Video Transcript
A solenoid has a length of 3.2
centimeters and consists of 90 turns of wire. The wire carries a current of 1.2
amperes. Calculate the strength of the
magnetic field at the center of the solenoid. Give your answer in teslas
expressed in scientific notation to one decimal place. Use a value of four 𝜋 times 10 to
the negative seventh tesla meters per ampere from 𝜇 naught.
Okay, so in this exercise, we’re
working with a solenoid, which is a series of turns or loops of wire. Now, we’re told that our solenoid,
has 90 turns, and we can see there definitely aren’t 90 here, but we can just
pretend there are. So this solenoid has 90 turns, and
we’ll say that’s represented by the letter capital 𝑁. Along with this, we know that the
length of our solenoid, we’ll call it capital 𝐿, is 3.2 centimeters and also that a
current, we’ll call it 𝐼, of 1.2 amperes is carried by this wire.

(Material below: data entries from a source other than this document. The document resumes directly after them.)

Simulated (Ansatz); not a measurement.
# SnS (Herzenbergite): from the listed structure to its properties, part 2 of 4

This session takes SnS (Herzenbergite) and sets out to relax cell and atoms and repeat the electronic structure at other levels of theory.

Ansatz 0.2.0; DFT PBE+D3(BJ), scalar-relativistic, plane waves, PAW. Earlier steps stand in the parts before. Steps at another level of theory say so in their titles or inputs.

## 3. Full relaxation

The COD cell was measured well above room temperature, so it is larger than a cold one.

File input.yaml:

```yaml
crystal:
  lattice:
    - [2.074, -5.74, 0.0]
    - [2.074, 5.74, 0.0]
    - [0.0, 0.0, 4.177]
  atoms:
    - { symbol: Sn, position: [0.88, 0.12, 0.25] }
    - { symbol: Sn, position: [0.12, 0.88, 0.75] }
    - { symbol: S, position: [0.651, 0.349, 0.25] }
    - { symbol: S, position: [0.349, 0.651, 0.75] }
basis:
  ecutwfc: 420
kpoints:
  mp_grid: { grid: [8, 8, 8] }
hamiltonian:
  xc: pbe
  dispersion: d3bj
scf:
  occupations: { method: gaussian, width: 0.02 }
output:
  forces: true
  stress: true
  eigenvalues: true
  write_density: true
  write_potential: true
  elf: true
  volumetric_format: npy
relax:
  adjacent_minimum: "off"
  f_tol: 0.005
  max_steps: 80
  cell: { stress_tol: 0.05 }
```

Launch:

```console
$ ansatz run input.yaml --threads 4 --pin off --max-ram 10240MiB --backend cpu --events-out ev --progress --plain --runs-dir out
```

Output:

Because of this current, the turns
in the solenoid will create a magnetic field around themselves. We want to calculate the strength
of that cumulative or overall field at the center of the solenoid. So, that would be about at this
point along its length. And if we were looking at the
solenoid end on through its circular cross section, we would find that point right
here. So it’s there that we want to solve
for the strength of the magnetic field, and we’ll call that field strength capital
𝐵.
At this point, we can recall a
mathematical relationship describing this magnetic field. The strength of the field at the
center of the solenoid is equal to 𝜇 naught, a constant called the permeability of
free space, multiplied by the total number of turns the solenoid has times the
current that exists in this wire all divided by the overall length of the solenoid
from end to end. In our problem statement, we’re
told what 𝑁, 𝐼, and 𝐿 are, and we’re also given the value to use for 𝜇
naught. So, we can substitute those given
values into our equation for 𝐵. So then, the value we use for 𝜇
naught is four 𝜋 times 10 to the negative seventh tesla meters per ampere. Capital 𝑁 is 90. The current 𝐼 is 1.2 amperes. And the length of the solenoid 𝐿
is 3.2 centimeters.
Before we calculate this magnetic
field strength, notice that the units of amperes, A, here cancel out in our
numerator and that also, in the numerator, we have these units of meters while in
the denominator we have a distance unit in centimeters. We’re going to give our answer in
teslas. We see that’s the unit right here
represented by capital T. And to do this, we’ll need our distance unit to cancel
out. To help that process along, let’s
convert the length of our solenoid from centimeters into meters. 100 centimeters is equal to one
meter. And therefore, 3.2 centimeters is
0.032 meters. And now, the distance units in our
numerator and denominator, written in meters, will indeed cancel out and we’re left
with units of teslas.
And when we calculate 𝐵, we get a
result in scientific notation to one decimal place of 4.2 times 10 to the negative
third teslas. This is the strength of the
magnetic field at the center of solenoid.